Historic Detroit

Every building in Detroit has a story — we're here to share it

Paul Kamper (1897 - Sept. 3, 1930)

Paul Kamper was the son of noted Detroit architect Louis Kamper and teamed up with his father on several projects, including the Broderick Tower and what would become the Hotel Detroiter.

Paul Kamper set out with several partners to build the Detroiter - built as the Hotel Savoy and later known as the Hotel La Salle - on Woodward at Adelaide. He and his wife, the former Helen Elizabeth Lowther, lived in a two-story, studio-bungalow on the hotel's roof. The New York Times described it as "a pretentious penthouse, modeled after an English country home, surrounded by a brightly flowered garden."

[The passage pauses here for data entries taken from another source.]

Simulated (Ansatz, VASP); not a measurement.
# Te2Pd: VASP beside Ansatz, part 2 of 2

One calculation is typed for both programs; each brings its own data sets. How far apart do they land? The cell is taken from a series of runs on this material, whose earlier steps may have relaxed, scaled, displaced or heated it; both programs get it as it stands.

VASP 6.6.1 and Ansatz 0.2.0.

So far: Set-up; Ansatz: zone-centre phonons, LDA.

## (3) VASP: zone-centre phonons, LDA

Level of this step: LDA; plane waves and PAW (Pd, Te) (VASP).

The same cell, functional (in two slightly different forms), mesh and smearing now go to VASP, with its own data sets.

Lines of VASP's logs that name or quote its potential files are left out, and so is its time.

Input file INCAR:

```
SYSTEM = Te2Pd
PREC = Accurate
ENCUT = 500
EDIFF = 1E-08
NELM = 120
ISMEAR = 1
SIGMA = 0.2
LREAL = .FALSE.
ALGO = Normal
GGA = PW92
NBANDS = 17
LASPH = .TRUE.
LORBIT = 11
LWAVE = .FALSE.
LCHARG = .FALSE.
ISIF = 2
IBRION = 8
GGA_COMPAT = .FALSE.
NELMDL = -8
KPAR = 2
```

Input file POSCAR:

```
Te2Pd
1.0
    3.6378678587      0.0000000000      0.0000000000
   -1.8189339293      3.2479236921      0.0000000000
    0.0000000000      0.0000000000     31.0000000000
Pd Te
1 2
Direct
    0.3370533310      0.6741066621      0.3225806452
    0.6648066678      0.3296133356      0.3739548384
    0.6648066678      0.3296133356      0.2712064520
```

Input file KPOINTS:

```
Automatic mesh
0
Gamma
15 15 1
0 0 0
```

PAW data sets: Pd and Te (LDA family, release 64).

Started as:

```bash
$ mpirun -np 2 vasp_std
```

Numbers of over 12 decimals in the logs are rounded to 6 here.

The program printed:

Kamper served as the treasurer and president of the hotel company for the first few years that the building was opened. The building was in trouble financially almost from the get-go. The hotel went under, and Kamper lost $500,000 (about $6.9 million today, when adjusted for inflation). When the hotel passed into receivership, the Kampers moved out, and into an apartment.

On the morning of Sept. 3, 1930, Kamper went downstairs at the Madrid Hotel and took a pistol from the cash drawer. He said he was going to his apartment and did not want to be disturbed. He laid down on a bed and shot himself in the heart. His body was found about an hour later by a housekeeper.

He was just 33 years old.

"Attorneys for the Kampers said the younger Kamper had long been despondent over financial affairs, having lost about $500,000 in the collapse of the hotel company," the New York Times wrote Sept. 4, 1930, in reporting the architect's suicide.